In Step 206, a data backup report is received from each SBA (to which a secondary data backup request had been issued in Step 204). In one embodiment of the invention, each data backup report may entail a message that indicates an outcome of the initiation of a secondary data backup process on a respective standby/secondary DFN. Subsequently, in one embodiment of the invention, a data backup report may relay a successful outcome representative of a successful secondary data backup process—i.e., the successful creation of a backup copy and the subsequent submission of the backup copy to the cluster BSS. In another embodiment of the invention, a data backup report may alternatively relay an unsuccessful outcome representative of an unsuccessful secondary data backup process—i.e., the unsuccessful creation of a backup copy due to one or more database-related errors. In one embodiment of the invention, similar outcomes may be obtained from the performance of the primary data backup process on the active/primary DFN (initiated in Step 202).

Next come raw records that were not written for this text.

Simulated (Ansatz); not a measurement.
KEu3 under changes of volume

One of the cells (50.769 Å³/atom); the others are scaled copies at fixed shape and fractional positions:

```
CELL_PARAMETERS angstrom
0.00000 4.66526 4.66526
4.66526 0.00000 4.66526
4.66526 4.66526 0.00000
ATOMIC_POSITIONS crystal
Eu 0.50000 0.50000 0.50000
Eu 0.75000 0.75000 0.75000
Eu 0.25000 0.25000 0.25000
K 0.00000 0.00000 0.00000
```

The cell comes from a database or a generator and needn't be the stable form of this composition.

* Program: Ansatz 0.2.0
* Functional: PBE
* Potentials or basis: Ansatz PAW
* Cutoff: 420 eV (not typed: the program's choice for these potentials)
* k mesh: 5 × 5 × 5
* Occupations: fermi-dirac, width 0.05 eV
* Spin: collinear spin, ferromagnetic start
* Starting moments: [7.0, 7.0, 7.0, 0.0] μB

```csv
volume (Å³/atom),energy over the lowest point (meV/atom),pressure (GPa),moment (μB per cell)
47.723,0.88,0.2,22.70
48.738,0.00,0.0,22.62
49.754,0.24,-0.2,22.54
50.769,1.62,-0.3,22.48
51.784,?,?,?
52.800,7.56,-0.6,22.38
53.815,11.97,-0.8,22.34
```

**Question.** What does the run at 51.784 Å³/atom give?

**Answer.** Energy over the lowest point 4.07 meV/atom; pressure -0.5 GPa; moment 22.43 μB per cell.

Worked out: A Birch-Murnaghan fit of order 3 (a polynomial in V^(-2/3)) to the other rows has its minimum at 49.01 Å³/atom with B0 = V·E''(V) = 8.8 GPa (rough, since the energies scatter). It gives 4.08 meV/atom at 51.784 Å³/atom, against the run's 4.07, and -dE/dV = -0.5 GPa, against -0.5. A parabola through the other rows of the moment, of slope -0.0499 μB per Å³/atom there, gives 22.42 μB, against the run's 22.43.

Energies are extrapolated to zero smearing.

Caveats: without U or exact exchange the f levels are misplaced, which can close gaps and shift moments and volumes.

In Step 208, an aggregated data backup report is issued back to the CAC (wherefrom the data backup request had been received in Step 200). In one embodiment of the invention, the aggregated data backup report may entail a message that indicates the outcomes (described above) pertaining to the various data backup processes across the DFC. Therefore, the aggregated data backup report may be generated based on the outcome obtained through the primary data backup process performed on the active/primary DFN in the DFC, as well as based on the data backup report received from each SBA, which may specify the outcome obtained through a secondary data backup process performed on a respective standby/secondary DFN in the DFC.
In one embodiment of the invention, the computer processor(s) (302) may be an integrated circuit for processing instructions. For example, the computer processor(s) may be one or more cores or micro-cores of a processor. The computing system (300) may also include one or more input devices (310), such as a touchscreen, keyboard, mouse, microphone, touchpad, electronic pen, or any other type of input device. Further, the communication interface (312) may include an integrated circuit for connecting the computing system (300) to a network (not shown) (e.g., a local area network (LAN), a wide area network (WAN) such as the Internet, mobile network, or any other type of network) and/or to another device, such as another computing device.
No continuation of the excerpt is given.